A few things ...
First, lateral CA can vary from lens unit to lens unit (for a given lens model), though for lenses that exhibit a lot of CA, the lens-to-lens variation is typically small relative to the overall CA inherent to the lens design. There can also be small variations due to sensor & lighting variations (effectively spectral response of sensor and spectrum of lighting play a secondary role). These are all reasons why manual adjustment controls are provided. For example, in Camera Raw 6.1 there are the "Correction Amount" sliders which are effectively volume controls. If you find that a profile for a lens slightly undercorrects with your camera, you can dial it up (and save the result as a custom default, if you wish). A bit like having a basic "lens profile editor" built into the app.
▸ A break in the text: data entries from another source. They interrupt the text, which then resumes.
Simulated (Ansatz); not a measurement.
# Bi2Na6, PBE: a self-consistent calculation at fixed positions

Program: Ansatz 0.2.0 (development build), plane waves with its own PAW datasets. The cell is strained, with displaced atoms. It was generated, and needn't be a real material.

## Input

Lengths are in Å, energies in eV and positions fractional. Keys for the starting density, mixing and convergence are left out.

Second, as noted in Tom Hogarty's comments: you do not need perfect flat (or even close to flat) lighting for the vignette estimation. What you need is consistent lighting from shot to shot, within an image set. That is, don't use a flashlight to illuminate the left side of the chart for the first shot, then the right side for the second shot! As long as the lighting is pretty consistent from shot to shot, the Adobe Lens Profile Creator ALPC can factor out nonuniformities in lighting across the chart. (Hint: The technology is related to, but not the same as, the automatic vignette correction used in Photoshop's pano stitching -- i.e., Photomerge.)
Remember that you are supplying multiple images (at least 3, preferably 5 to 9) within a set to ALPC. It is true that if you were trying to estimate vignette falloff from a single image (e.g., by taking an image of a plain surface), then yes you'd want that surface/field to be uniformly illuminated. But that's not the case here, so those assumptions / requirements / prerequisites do not apply.